NOBLESVILLE, Ind.– A local veteran is on a new mission these days to help student veterans and those who are struggling after serving our country.
Dave Closson grew up always wanting to serve. His father, a retired sergeant major and airborne ranger, served in Vietnam.
“He is just a walking, talking excellent role model. A man of integrity, and family man,” Closson said. “Growing up, I always wanted to be just like be dad.”
Closson joined the service at a young age. He joined the Illinois Army National Guard.
“I thought I could have the best of both worlds. I could serve and do all the fun Army stuff I knew I would love, but I could also have a civilian life,” he explained.
Closson was deployed during his junior year of college. He went overseas and fought as part of Operation Iraqi Freedom. During his first week there, Closson said he was driving a Humvee when he and his fellow soldiers were hit with an IED.
“All of a sudden, I heard this just loud explosion and everything went black and I felt my body being thrown to the right,” Closson recalled. “The sound is kind of hard to describe, but it reminded me of a slow glass breaking. Finally, things started to appear and the truck was full of dust. The windows were shattered. Both of my tires on the driver’s side were flat. We were still trying to orient ourselves, like what just happened? We realized, ‘Hey, we just got blown up, we need to get out of the area in case it’s an ambush.’ So we pushed on and got on the radio, and started checking on everyone in the truck.”
Physically, Closson was ok. He said mentally and emotionally, he had prepared himself for the worst.
“But you can only prepare yourself so much for being blown up,” he said.
Closson told CBS4 there were several times he experienced “near-misses.”

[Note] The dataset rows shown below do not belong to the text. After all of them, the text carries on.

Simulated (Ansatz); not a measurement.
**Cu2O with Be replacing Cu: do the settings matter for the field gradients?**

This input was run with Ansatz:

“So, it wasn’t a direct hit to our Humvee or a motor didn’t land right next to us, but maybe 15-20 feet away,” he explained.
Closson spoke candidly about his time overseas. He said several of his fellow soldiers were wounded in battle. One person took his life while deployed.
When asked how he is able to relive those difficult moments, Closson said to him, it feels like another life ago.
“That was part of the job. I had mentally and emotionally prepared for combat and so going through combat, I knew it was a part of the job. I knew things like that could happen. Once I returned, having my father who was a Vietnam veteran and saw a lot of combat there, I had a good role model in my life. “Somebody that showed me that yes, events like that can happen to you, but they don’t have to change you. You can still live a very successful fulfilling life,” he went on.
Closson was discharged in May 2006. He returned to Illinois just in time to watch his friends and former classmates graduate from college. That was difficult for him, because he knew going back to school would mean having to start over with new people.
“When I started school that fall, I was older than all the other students,” he said. “I didn’t feel like I fit in. I’m older. I’ve got all these life experiences. I was also still dealing with some post-traumatic stress, hypervigilance, couldn’t sleep, and years later I found out I had an undiagnosed traumatic brain injury as well from the IED, so that presented its own sort of menu of challenges when it came to focusing on class and organization.”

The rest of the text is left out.